The Mother of All Turkana
The story of Nayece, the legendary mother of all Turkana, begins many years ago when a group of eight young men lost a bull. The bull of a specific shade of grey or engiro, was their source of wealth and they could not afford to lose it. The eight young men set out on a journey to find the lost bull.
They passed through valleys and hills, fought with wild animals on the way, passed through communities who saw them as possible spies sent by their enemies and felt threatened. They endured climate changes from one area to another, from scorching sun to heavy rainfall.
They travelled eastwards from the country of Jie in Karamoja, tracking the lost bull of a specific shade of grey, engiro.
Descending to the escarpment which now serves as the border between Uganda and Kenya, the young men arrived at the headwaters of the Tarash River. They were struck by the beauty of this foreign landscape, where the sand is light, the trees are few and the wind blows freely. They could see where the sun touched the ground and they fell in love with the sun set.
There in this foreign land on a hill called Moru Anayece which means ‘Nayece’s Mountain’, they found the bull of a specific shade of grey, engiro, living with Nayece. Nayece, an old woman, had also come from Karamoja to gather wild fruits. She led the young warriors into a lush and verdant valley, unoccupied by people. The valley was rich in wild berries which even today are an important part of the Turkana diet. She welcomed the young men by showing them around the area, gave the men fire and taught them how to cook.
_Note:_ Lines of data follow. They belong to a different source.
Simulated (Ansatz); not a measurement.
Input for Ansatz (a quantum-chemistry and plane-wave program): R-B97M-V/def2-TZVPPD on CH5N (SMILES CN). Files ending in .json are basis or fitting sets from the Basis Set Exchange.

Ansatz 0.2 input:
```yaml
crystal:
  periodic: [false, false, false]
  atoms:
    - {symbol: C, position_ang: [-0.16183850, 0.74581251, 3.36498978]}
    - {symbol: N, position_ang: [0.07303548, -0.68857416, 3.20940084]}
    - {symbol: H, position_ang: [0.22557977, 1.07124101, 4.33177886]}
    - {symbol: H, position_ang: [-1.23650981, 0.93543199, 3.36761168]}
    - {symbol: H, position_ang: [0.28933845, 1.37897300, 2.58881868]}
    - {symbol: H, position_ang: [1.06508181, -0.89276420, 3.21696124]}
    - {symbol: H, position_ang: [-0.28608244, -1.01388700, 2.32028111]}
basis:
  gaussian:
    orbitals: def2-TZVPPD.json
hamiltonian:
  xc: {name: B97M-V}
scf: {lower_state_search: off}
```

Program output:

Impressed with the area, the young men return to the country of the Jie, to collect additional young men and girls, and to drive herds of livestock back to the Tarash. They decided to remain in the new area permanently, and thus became the Turkana. Nayece divided the men into the territorial sections which are the basis of Turkana society today. She became the mother-heroine of the Turkana. Ever since, the Turkana and the Jie have been allies.
Lake Turkana, is located in Turkana County in the Kenyan Rift Valley, in northern Kenya, bordering Ethiopia. Lake Turkana is the world’s largest permanent desert lake and the world’s largest alkaline lake. By volume it is the world’s fourth-largest Salt Lake. The Nile crocodiles are found in great abundance on the flats. The rocky shores are home to scorpions and carpet vipers. The lake is rich in fish and fishing is very important to the local economy. Lake Turkana has three National parks; Sibiloi National Park which lies on the lake’s eastern shore, Central Island National Park and South Island National Park which lie in the lake. Both are known for their Nile crocodiles. They are now listed as a UNESCO World Heritage Site.